Shares in U.S. aluminum and steel companies from Alcoa Corp. to Nucor Corp. surged after the U.S. Commerce Department recommended that President Donald Trump impose a range of restrictions on imports from tariffs to quotas.
In a briefing with reporters on Friday over the results of his department’s investigation, Commerce Secretary Wilbur Ross proposed a 24 percent global tariff on steel shipments coming into the U.S. and a 7.7 percent duty on aluminum imports. Trump has the latitude to choose between these types of options or even enter talks with producers to find solutions.
The recommendations pushed up Century Aluminum Co. as much as 11 percent, while Alcoa gained 5.5 percent. Aluminum on the London Metal Exchange rose as much as 2.4 percent as of 5:15 p.m. in London.

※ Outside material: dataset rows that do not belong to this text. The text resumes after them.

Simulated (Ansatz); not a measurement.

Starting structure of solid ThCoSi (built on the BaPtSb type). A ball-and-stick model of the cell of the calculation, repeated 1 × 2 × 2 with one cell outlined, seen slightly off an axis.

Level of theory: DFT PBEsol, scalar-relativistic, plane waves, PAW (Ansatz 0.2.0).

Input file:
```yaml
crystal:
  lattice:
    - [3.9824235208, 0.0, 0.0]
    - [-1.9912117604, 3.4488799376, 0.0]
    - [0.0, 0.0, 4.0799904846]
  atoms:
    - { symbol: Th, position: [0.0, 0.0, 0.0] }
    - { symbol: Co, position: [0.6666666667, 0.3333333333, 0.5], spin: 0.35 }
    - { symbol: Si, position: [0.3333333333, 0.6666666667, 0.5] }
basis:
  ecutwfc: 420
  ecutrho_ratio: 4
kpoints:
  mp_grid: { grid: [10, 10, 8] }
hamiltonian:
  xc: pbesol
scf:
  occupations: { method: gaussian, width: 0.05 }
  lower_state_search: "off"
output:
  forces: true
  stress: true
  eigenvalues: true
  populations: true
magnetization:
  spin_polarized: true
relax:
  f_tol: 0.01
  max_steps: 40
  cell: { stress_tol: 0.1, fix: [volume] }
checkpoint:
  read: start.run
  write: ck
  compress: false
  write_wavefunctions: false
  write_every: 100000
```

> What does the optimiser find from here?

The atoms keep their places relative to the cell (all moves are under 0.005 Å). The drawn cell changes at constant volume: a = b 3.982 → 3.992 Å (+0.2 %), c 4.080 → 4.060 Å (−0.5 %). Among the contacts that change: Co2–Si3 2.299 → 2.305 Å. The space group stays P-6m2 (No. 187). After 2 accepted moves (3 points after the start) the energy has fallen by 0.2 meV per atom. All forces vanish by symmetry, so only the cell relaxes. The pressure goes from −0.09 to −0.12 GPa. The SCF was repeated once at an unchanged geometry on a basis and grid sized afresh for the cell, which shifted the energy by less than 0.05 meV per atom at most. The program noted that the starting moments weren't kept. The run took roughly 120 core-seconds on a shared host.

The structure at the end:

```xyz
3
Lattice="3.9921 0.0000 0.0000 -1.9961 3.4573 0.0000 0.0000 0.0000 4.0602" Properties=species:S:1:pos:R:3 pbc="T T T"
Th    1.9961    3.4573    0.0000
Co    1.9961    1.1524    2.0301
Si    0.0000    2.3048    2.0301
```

Among steelmakers, Nucor, the largest American producer, climbed almost 6 percent, the biggest intraday increase since November 2016. U.S. Steel Corp. advanced 13 percent, the most since November.
Trump instructed the Commerce Department last year to probe whether imports of steel and aluminum represent a threat to U.S. national security. The investigation took place under the seldom-used Section 232 of the Trade Expansion Act of 1962. Commerce Secretary Wilbur Ross last month submitted his department’s final reports to Trump on steel and aluminum.